Bicycling on the Northwest Side: Less Distractions, More Scenery

Bicycling on the Northwest Side: Less Distractions, More Scenery
Yes, this really is Chicago

2012 can unofficially be called "The Year of The Bicycle" for Chicago. Like the bicycle boom the 1970's and 80's, cycling has come around again as being an affordable, resource-friendly means of transportation. It's also a fairly-safe way of staying in shape, depending on where one bicycles to begin with.

From the long-utilized Lakefront path, to the Midway Plaisance, up to Logan Boulevard, cyclists are now seen year-round in a variety of forms: the "fixie rider" on a vintage bicycle with expensive Ray Ban sunglasses and accompanying wardrobe, the "exercyclist" in Spandex, and heavy-duty cyclists in bicycles that are custom-fitted for a variety of terrain and weather conditions.

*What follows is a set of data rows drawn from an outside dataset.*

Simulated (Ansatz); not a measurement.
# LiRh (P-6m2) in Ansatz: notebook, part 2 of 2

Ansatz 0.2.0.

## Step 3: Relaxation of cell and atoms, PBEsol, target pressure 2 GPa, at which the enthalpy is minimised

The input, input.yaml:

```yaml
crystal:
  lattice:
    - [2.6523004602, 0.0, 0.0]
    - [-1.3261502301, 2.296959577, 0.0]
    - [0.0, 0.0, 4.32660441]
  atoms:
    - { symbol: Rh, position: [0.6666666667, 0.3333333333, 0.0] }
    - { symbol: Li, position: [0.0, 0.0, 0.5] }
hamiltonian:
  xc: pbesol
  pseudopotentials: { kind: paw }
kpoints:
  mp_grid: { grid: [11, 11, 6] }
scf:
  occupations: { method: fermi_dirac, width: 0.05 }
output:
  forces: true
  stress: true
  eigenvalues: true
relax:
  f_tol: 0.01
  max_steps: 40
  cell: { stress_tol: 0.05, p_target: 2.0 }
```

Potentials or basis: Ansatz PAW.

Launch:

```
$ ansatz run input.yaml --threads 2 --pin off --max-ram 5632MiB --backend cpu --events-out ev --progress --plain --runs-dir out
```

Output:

The city of Chicago has made great strides to promote bicycling and bicycle safety, especially within this year alone. Not only have miles of bike lanes been painted on major arterial roads, but secure bike lanes (complete with pylons to ward-off wayward motorists) have also been erected, most notably along Elston Avenue.

The Northwest side is no exception as well. A bicycle lane is handily present along the entire length of Elston Avenue, up from its inception at Milwaukee Avenue in West Town to its end, again on Milwaukee Avenue, in Norwood Park. Milwaukee Avenue also has a bicycle lane, starting in front of the police station where the road becomes wider near Foster Avenue.

This area, northwest of Old Irving Park/Mayfair, not only has relatively low vehicular traffic, but also contains Caldwell Woods. One of the few forest preserves located within the city of Chicago, Caldwell Woods contains miles of bicycle path, including the Skokie trail, following the North Branch of the Chicago River.

Northwestsiders (and cyclists pedaling through that area) can easily enter Caldwell Woods from the intersection of Milwaukee and Devon Avenues (resist the urge to stop at Superdawg when bicycling off calories).  Cyclists also have the option of a scenic route through one of Chicago's most beautiful and unknown neighborhoods: Forest Glen.

Touching Caldwell Woods at its end where the golf course is located, Forest Glen is a little slice of suburbia sandwiched between the hustle of Milwaukee and Elston Avenues, north of Bryn Mawr Avenue. Streets in Forest Glen do not follow the Chicago grid pattern, and contain many spectacular post-and pre-war homes, especially those that overlook the forest. Some of these homes are actually not located on a street at all! Several blocks, including Indian Avenue, contain massive Mid-Century Modern homes that have a front lawn that extends right into the woods.  This is the only neighborhood within the city of Chicago where residential homes are only accessible by an alley.

After emerging from Forest Glen into the actual forest of Caldwell Woods/Bunker Hill, cyclists are greeted by the bike trail's inception in the parking lot on Devon Avenue. Bucolic hills and fields will roll along with cyclists as they follow the trail that winds with the Chicago River bends.

In some neighborhoods, the more haute couture-inclined cyclists tend to choke roads already congested with parked cars and stop-and-go traffic. It's incredibly easy to pedal just a few minutes north of Wicker park, Logan Square, etc, and find space to be that velodrome star, burn off Christmas and Thanksgiving, or show off those new Wayfarers and hipster haircuts.